Friday, November 09, 2012

The Supposed Virtue of Romney’s Conceding

Over the radio, I heard a local bureaucrat pontificate over the supposed “virtue” of defeated US presidential candidate Mitt Romney on conceding the race to re-elected President Obama as worthy of emulation by local politicians.

From Breitbart.com (bold mine)
Speaking to a large but dispirited crowd at the Boston Convention and Exhibition Center, Romney began his speech on a gracious note:
 "Thank you, my friends. Thank you so very much."

"I have just called President Obama to congratulate him on his victory." 

With only the state of Florida's 29 electoral college votes undecided, President Obama held an insurmountable 303 to 200 electoral college lead over Governor Romney.
The act of conceding, could in the surface, seem as sportsmanship or as gentleman’s behavior.  Yes, political agents love to draw people's attention towards superficial abstractions by pinning the blame or conflicts on people's behavior rather than from systemic flaws.

But my point is that Mr. Romney’s loss has already been an established fact or a reality when he made the concession.

So being a politician, Mr. Romney opted to save face by being gracious in the face of defeat than become a sour grape—the latter would have put at risk his political career or future political actions.

In other words, US electoral conditions vary from Philippine elections such that the former’s electronic platform which produced immediate results,  supposedly removed the stigma of cheating or electoral fraud that has been the key source of acrimony in the local setting.

Of course, we can never really say how clean the US elections had been since any electoral cheating in the digital age would have meant largely untraceable systematic manipulation.

As former assistant secretary of US Treasury and former associate editor of Wall Street Journal Paul Craig Roberts duly noted
With electronic voting machines, which leave no paper trail and are programmed with proprietary software, the count can be decided before the vote. Those who control the electronics can simply program voting machines to elect the candidate they want to win. Electronic voting is not transparent. When you vote electronically, you do not know for whom you are voting. Only the machine knows.

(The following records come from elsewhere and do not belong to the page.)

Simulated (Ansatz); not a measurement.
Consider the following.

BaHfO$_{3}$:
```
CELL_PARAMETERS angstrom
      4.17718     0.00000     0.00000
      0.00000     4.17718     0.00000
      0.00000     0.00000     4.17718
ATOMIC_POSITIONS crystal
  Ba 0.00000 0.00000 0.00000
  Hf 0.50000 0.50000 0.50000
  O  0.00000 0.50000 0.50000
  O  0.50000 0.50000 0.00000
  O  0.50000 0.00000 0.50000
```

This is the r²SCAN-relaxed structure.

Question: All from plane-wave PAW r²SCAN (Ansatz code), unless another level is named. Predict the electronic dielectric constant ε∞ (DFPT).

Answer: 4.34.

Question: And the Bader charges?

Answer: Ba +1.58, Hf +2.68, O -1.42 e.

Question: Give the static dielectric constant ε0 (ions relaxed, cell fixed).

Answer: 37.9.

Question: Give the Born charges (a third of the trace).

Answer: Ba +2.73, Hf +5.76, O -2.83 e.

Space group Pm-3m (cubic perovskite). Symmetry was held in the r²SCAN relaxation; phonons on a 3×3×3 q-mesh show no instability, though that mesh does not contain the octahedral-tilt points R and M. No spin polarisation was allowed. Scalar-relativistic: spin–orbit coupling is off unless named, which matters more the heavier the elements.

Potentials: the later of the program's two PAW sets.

According to most polls, the race for the White House is too-close-to-call. History has shown that when an election is close and there’s no expectation of a clear winner, these are the easiest ones to steal. Even more important, the divergence between exit polls, perhaps indicating the real winner, and the stolen result, if not overdone, can be very small. Those who stole the election can easily put enough experts on TV to explain that the divergence between the exit polls and the vote count is not statistically significant or is it because women or racial minorities or members of one party were disproportionately questioned in exit polls.
The world does not operate in a vacuum. People act based on incentives. Laws, regulations and social or political economic systems have material influences on people's behavior and actions.